Abdul Halik Azeez is a multidisciplinary artist and organizer based in Sri Lanka. His artistic practice delves into the interplay between technologies of power, contemporary culture, lived experiences, and media. His practice predominantly draws from the postwar transformations that have impacted his country, such as the effects of gentrification, economic crises, tourism, and renewed ultranationalist politics. In 2019, along with artist and curator Sandev Handy, he cofounded The Packet, a collective of emerging artists from Sri Lanka committed to hyper-locality, playfulness, and collaborative process.

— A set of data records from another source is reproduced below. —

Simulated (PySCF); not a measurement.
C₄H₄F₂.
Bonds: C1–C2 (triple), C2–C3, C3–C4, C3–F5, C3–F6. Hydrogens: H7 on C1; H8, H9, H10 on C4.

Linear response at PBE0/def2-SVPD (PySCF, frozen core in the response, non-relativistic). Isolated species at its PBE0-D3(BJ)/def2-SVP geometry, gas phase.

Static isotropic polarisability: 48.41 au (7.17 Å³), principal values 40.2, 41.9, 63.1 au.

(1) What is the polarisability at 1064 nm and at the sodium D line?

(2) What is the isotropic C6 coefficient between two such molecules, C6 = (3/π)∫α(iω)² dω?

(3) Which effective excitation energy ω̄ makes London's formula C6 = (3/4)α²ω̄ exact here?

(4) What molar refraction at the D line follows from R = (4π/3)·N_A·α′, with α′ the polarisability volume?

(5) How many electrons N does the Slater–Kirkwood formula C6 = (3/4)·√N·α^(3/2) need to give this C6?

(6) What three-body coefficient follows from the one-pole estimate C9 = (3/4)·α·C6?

Boyoung Chang teaches in the Department of East Asian Studies at the University of Alberta. Chang's research focuses on photography and art created in and about modern and contemporary Korea. Chang has published articles about the visualization of Korea, including “When Photographs Refuse to Speak: Oh Heinkuhn's Gwangju Story” (2022), and “De/Bordering Korea: North Korea Represented in Liminal Space” (2023).
Pamela N. Corey teaches in the Art and Media Studies program at Fulbright University Vietnam in Ho Chi Minh City. She is the author of The City in Time: Contemporary Art and Urban Form in Vietnam and Cambodia (2021). She was the guest coeditor of “On Modern and Contemporary Cambodian Art and Aesthetics,” a special issue of Udaya: Journal of Khmer Studies (2014), and “Voice as Form,” a special issue of Oxford Art Journal (2020).
Iftikhar Dadi teaches in Cornell University's Department of History of Art. He is the author of Lahore Cinema: Between Realism and Fable (2022) and Modernism and the Art of Muslim South Asia (2010). He is the editor of The Lahore Biennale Reader 01 (2022) and Anwar Jalal Shemza (2015). Dadi coedited The Art and Architecture of Migration and Discrimination: Pakistan, Turkey and Their European Diasporas (2023); Lines of Control: Partition as a Productive Space (2012); and Unpacking Europe: Towards a Critical Reading (2001). He also curated Pop South Asia (2022) at the Sharjah Art Foundation. As an artist, Iftikhar Dadi collaborates with Elizabeth Dadi.
Lalitha Gopalan teaches in the Department of Radio-Television-Film at the University of Texas at Austin. Her books include Cinemas Dark and Slow in Digital India (2021); Cinema of Interruptions: Action Genres in Contemporary Indian Cinema (2002); Bombay (2005); and the edited volume The Cinema of India (2010).
Ellen Larson teaches contemporary art from Asia in the Center for the Art of East Asia at the University of Chicago. They are also a 2024 Margaret F. Williams Memorial Art Curatorial Fellow at the Asian Art Museum of San Francisco. Larson's scholarship has appeared in many international publications, and they have curated exhibitions and cultural symposia throughout Asia and the United States.
Nancy P. Lin teaches in the Department of History of Art at Cornell University. She cocurated the exhibition Between Performance and Documentation: Contemporary Photography and Video from China (2023) at the Johnson Museum of Art. Her recent publications have been featured in Art Journal, Journal of Contemporary Chinese Art, and other edited volumes and exhibition catalogs.
Luke Robinson teaches film studies in the Faculty of Media, Arts, and Humanities at the University of Sussex. He is the author of Independent Chinese Documentary: From the Studio to the Street (2013) and the coeditor, with Chris Berry, of Chinese Film Festivals: Sites of Translation (2017). His writing has also appeared in books and journals, including DV-Made China, The New Chinese Documentary Movement, Screening China's Soft Power, Positions: Asia Cultures Critique, Screen, and Journal of Chinese Cinemas. From 2019 to 2024, he was a co-investigator on the AHRC-funded grant “Independent Cinema in China: State, Market, and Film Culture,” which helped establish the Chinese Independent Film Archive (CIFA) at Newcastle University.